Showing posts with label Game AI. Show all posts
Showing posts with label Game AI. Show all posts

Sunday, October 20, 2024

Teaching an AI to Play Tic-Tac-Toe Using Reinforcement Learning

Reinforcement learning (RL) is an exciting branch of machine learning where an agent learns to make decisions by interacting with an environment. Unlike traditional supervised learning, the agent in RL is not explicitly told what action to take; instead, it explores, receives feedback, and improves over time based on rewards.

In this blog, we will explore how reinforcement learning works by building a simple Tic-Tac-Toe game environment and training an AI agent to play the game using a popular RL algorithm called **Q-Learning**.

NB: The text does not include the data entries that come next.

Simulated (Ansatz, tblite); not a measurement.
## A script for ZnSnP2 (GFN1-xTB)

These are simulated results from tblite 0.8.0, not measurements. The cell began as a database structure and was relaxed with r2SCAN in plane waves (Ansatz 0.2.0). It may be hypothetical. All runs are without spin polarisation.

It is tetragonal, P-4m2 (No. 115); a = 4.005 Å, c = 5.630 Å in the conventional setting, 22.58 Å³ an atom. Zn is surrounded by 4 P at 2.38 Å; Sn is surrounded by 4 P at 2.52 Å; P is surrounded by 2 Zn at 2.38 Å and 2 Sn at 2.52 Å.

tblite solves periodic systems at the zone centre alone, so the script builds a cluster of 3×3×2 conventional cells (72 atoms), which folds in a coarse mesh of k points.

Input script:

### What is Reinforcement Learning?

At its core, reinforcement learning involves an agent that takes actions in an environment. The environment responds with a new state and a reward, and the agent's goal is to maximize the total reward it receives over time. This framework can be applied to many problems like robotics, gaming, and decision-making systems.

Here's a brief breakdown of the key components in RL:
- **Agent**: The learner or decision-maker (our AI player in this case).
- **Environment**: Where the agent acts (the Tic-Tac-Toe board).
- **Actions**: The possible moves the agent can take (placing 'X' or 'O' on the board).
- **State**: A representation of the current situation in the environment (the current board configuration).
- **Reward**: Feedback from the environment after each action (positive for winning, negative for losing).

Now, let's dive into how we can train an AI agent to play Tic-Tac-Toe using these principles.

### Step 1: The Tic-Tac-Toe Environment

We first create the Tic-Tac-Toe game environment. This environment will be responsible for:
1. Managing the game board (a 3x3 grid).
2. Letting two players (Player 1 and Player 2) take turns making their moves.
3. Determining when a player wins or the game ends in a draw.

In the environment class, the `step()` method takes an action (the position where the player wants to place their marker) and returns:
- The new state of the board.
- A reward: +1 for winning, 0 for a draw, and -1 for an invalid move.
- Whether the game is finished or not.

We also have a `render()` method to visualize the board and a `reset()` method to reset the board for a new game.

### Step 2: The Q-Learning Agent

Q-Learning is a popular RL algorithm that allows the agent to learn which actions to take based on its experiences. The agent uses a **Q-table** to store the expected rewards for different actions in different states.

#### How Does the Q-Table Work?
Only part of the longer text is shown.